How Extensive is the Use of Latin and Greek in English Vocabulary?
For
hundreds of years after the fall of the Roman Empire, Latin and Greek were used
throughout Europe as the languages of education and knowledge.
European
scholars wrote their works in them and educated men corresponded mostly in
Latin, with some Greek, with other educated men of their own or different
nationalities.
As late
as the end of Queen Elizabeth's reign, Francis Bacon wrote his scientific works
in Latin. This despite the fact that he was one of the most accurate and
precise writers of English the English race has ever produced.
In fact,
the writing of works in Latin and Greek in order to secure an international
audience continued up into the eighteenth century.
The
perspective that Latin and Greek were the languages of the educated accounts
for the fact that practically any term we use connected with knowledge or any
of the arts, or with religion, science, or education, is of Latin and Greek
origin.
Even Anglo-Saxon words were influenced by Latin
The terse
simple words in English, referring to the "home", the
"family", or the "farm" are mostly from the Anglo-Saxon,
but even here there is an important Latin influence.
We must
remember that the Romans were in Britain for nearly 400 years and left a strong
influence on the local speech, so that the Anglo-Saxons, when they arrived,
also picked up and incorporated a great many Latin words into their own
language.
An
everyday Anglo-Saxon-sounding word; such as, plum comes from the Anglo-Saxon
pluma; but pluma is merely an Anglo-Saxon mispronunciation of the
Latin pruna (plum) from Greek, prounon, a later form of proumnon;
which, by the way, comes to us also, through the French, in the form prune.
Again,
take the familiar word bishop which is derived from the Anglo-Saxon biscop;
but biscop in its turn is only an amputated form of the Latin episcopus
(overseer, superintendent), and when we want to form an adjective from bishop
we have to go straight to Latin for episcopal; which comes from the
Greek word episcopos (watcher, overseer) from the Greek elements, epi-,
"over" and -scope, "watcher, examiner". Many other
examples of this kind may be cited ad infinitum.

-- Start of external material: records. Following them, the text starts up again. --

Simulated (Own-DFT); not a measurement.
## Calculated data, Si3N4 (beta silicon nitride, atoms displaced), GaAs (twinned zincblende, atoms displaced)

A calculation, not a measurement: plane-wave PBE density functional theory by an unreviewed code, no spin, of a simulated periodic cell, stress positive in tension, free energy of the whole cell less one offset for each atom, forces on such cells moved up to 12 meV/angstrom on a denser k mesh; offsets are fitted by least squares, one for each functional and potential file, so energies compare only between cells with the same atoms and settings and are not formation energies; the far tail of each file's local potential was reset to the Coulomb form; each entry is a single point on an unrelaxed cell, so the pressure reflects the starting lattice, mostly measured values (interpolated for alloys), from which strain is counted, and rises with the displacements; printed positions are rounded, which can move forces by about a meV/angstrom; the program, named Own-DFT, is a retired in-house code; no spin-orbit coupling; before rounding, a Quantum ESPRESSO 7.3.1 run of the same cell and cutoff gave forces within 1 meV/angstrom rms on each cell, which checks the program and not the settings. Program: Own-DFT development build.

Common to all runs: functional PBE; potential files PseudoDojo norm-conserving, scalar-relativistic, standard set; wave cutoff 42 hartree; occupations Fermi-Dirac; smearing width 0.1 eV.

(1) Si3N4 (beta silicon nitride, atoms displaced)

The history of English was Strongly influenced by French
Not only
did Latin come into English directly and through the medium of Anglo-Saxon, but
it also came in a copious stream through French.
When
William the Conqueror defeated the English at Senlac, in 1066, and established
a Norman aristocracy in England; French became the language of the court and of
the landed proprietors and of the upper classes in general, and French was
itself a language of almost pure Latin origin.
Above
all, it must not be forgotten that Latin was the language of churchmen and of
the services of the Church from the ninth century to the sixteenth century.
As a
result of this continued influence of Latin (as well as Greek elements) from so
many directions, English vocabulary is simply saturated with both of these
classical sources.
The Importance of Latin and Greek etymologies in English words
Classical Greek has contributed significantly to the richness of English
vocabulary
For
speakers of English, Greek has been traditionally perceived as remote,
esoteric, and yet worth a great deal of respect.
Greek word-forming
patterns, words, and word elements were adopted and adapted into Latin over
1,500 years, and passed through Latin into many European and other languages,
being used in the main for scholarly and technical purposes.
The flow
into English was at first limited and largely religious. The significant influx
was in the late Middle ages and the renaissance.
The
spelling of Greek words in English was shaped by the orthographics of Latin and
French: Greek kaligraphia bacame Latin calligraphia, French calligraphie,
and English calligraphy.
Occasionally,
a more Greek look survives; as with, kaleidoscope, not calidoscope,
and kinetic, not cinetic.
English is much richer as a result of Classical Greek contributions
The
word-creating capacity of Greek, while prodigious, is not unique; nor has it
usually had a direct channel into the Western European languages; as a result,
even the most rigorous scientific terminologies are hybrid.
One
example includes the names of the geological eras, created in English as an
ad-hoc system unlikely to have been a classical Greek scholar's choice.
The
Greeks were the first Europeans to use an alphabet, to theorize about language,
and to frame language categories.
Most of the literary genres of the western world were invented or formalized by the Greeks and many of the names they used have passed with only minor adaptation to many successor languages. Etymology of words or their "true meanings"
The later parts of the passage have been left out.